2 August 2023

Edward Luttwak: The U.S. Must End the Russia–Ukraine War

FRANCIS P. SEMPA

When Edward Luttwak speaks, world leaders listen — and now they must consider heeding his advice on Ukraine.

Luttwak has been advising world leaders, including U.S. presidents, since the 1980s. He is the author of seminal books on history and strategy, including The Grand Strategy of the Roman Empire, The Grand Strategy of the Byzantine Empire, The Rise of China vs. The Logic of Strategy, Strategy: The Logic of War and Peace, and Coup d‘État: A Practical Handbook. Most recently, he has been writing about the Russia–Ukraine war and about China for the online journal UnHerd, and he recently appeared in an hour-long podcast on UnHerd’s website.

Luttwak believes that despite all the talk in Washington and in other Western capitals about “unwavering support” for Ukraine, Western leaders, including President Joe Biden, seek a negotiated settlement with Russia. The much-anticipated Ukrainian offensive has stalled. Russia’s government survived a scare by the Wagner Group, and its troops are fighting better now than in the first year of the war. Historically, “when Russia goes to war they always mess up” at first, Luttwak says, but “as the war goes on Russians fight better,” and that is what is happening now. Top U.S. officials, like CIA Director William J. Burns, recognize this fact and have advised Biden accordingly, which is why Biden poured cold water on the Ukraine-in-NATO suggestion. Putin, Luttwak noted, has also publicly pulled back from the “nuclear threat” in a signal to Ukraine and the U.S. that a negotiated solution is possible. Luttwak also contends that Ukraine’s leaders also know that a negotiated peace is the most realistic scenario for ending the war.

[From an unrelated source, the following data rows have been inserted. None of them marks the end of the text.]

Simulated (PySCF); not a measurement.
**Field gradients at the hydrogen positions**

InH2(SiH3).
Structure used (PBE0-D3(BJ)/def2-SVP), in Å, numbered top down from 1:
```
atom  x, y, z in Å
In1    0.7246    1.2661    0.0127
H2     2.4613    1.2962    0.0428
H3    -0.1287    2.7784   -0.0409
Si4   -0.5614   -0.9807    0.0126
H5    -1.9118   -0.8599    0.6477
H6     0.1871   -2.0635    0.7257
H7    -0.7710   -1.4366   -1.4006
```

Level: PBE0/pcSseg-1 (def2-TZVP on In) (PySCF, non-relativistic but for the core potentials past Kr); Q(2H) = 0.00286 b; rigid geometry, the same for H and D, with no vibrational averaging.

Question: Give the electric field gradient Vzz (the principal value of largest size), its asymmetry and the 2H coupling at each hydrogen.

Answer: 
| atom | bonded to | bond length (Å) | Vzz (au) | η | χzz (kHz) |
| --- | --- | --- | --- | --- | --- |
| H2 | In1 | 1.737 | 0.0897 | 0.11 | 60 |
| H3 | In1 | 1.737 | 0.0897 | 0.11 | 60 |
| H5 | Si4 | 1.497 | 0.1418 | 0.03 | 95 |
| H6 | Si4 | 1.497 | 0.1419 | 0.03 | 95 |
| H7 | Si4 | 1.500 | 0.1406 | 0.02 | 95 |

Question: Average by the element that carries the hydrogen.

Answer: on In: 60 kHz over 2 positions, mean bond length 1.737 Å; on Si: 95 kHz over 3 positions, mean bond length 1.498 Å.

U.S. leaders, according to Luttwak, want a Russia–Ukraine settlement precisely because of the more significant geopolitical threat of China in the western Pacific. This is in line with what former Pentagon official Elbridge Colby has suggested. That threat, Luttwak says, is centered around the person of Xi Jinping, who Luttwak believes is “obsessed” with China’s “rejuvenation” and who thinks China’s “rejuvenation” demands reunification with Taiwan — if necessary, by force. Xi is preparing China for war.

One clue that China is preparing for war, Luttwak contends, is Xi’s recent order to Communist Party officials across the country “to rapidly increase the supply of arable land by any means possible.” Luttwak compares this order to Mao Zedong’s “Great Leap Forward,” which sacrificed tens of millions of Chinese in a futile effort to quickly industrialize China in the late 1950s to early 1960s. China, Luttwak notes, produces enough food to feed its population, but it relies on imports from Argentina, Canada, Brazil, and the United States to feed its cattle, pigs, ducks, and chicken. Xi knows that if China goes to war over Taiwan, those imports “would quickly dry up.”

This means that China is reversing its recent “reforestation efforts” in order to increase the amount of arable land — land that will be needed to produce beans, wheat, soya, and other cereals — in the event of war. And it is doing this by forcible means if necessary — just the way Mao did during the Great Leap Forward. Luttwak notes that during the last few months, Xi has spoken about the need to prepare for “extreme circumstances” and for “worst-case and extreme scenarios,” which Luttwak believes are codewords for preparing for “the danger of war.” Those remarks coincide with Xi’s recent orders to Chinese commanders in the Taiwan Strait theater to increase “training under real combat conditions to raise the capability to fight and win.”

In his interview on the UnHerd website, Luttwak compared Xi to Mussolini, whose bluster and aggression in the 1930s helped bring on World War II. Mussolini saw war as a way to rejuvenate the Italian people. Luttwak believes Xi sees war over Taiwan in similar terms for China. “When somebody keeps talking about war,” Luttwak says, world leaders should take note. Some American leaders understand this, but others do not. Those who understand Xi and the threat China poses to American interests in the western Pacific want the Russia–Ukraine war to end —sooner rather than later — so that U.S. policymakers can focus on the greater threat in the western Pacific.

“We have a dangerous future,” Luttwak says, “because of … Xi Jinping,” whom he describes as a tyrant who is leading the Chinese people — and, perhaps, much of the world — into a potentially catastrophic war. We would be far better off if the Chinese people killed Xi, Luttwak says, but unfortunately tyrannicide is out of fashion.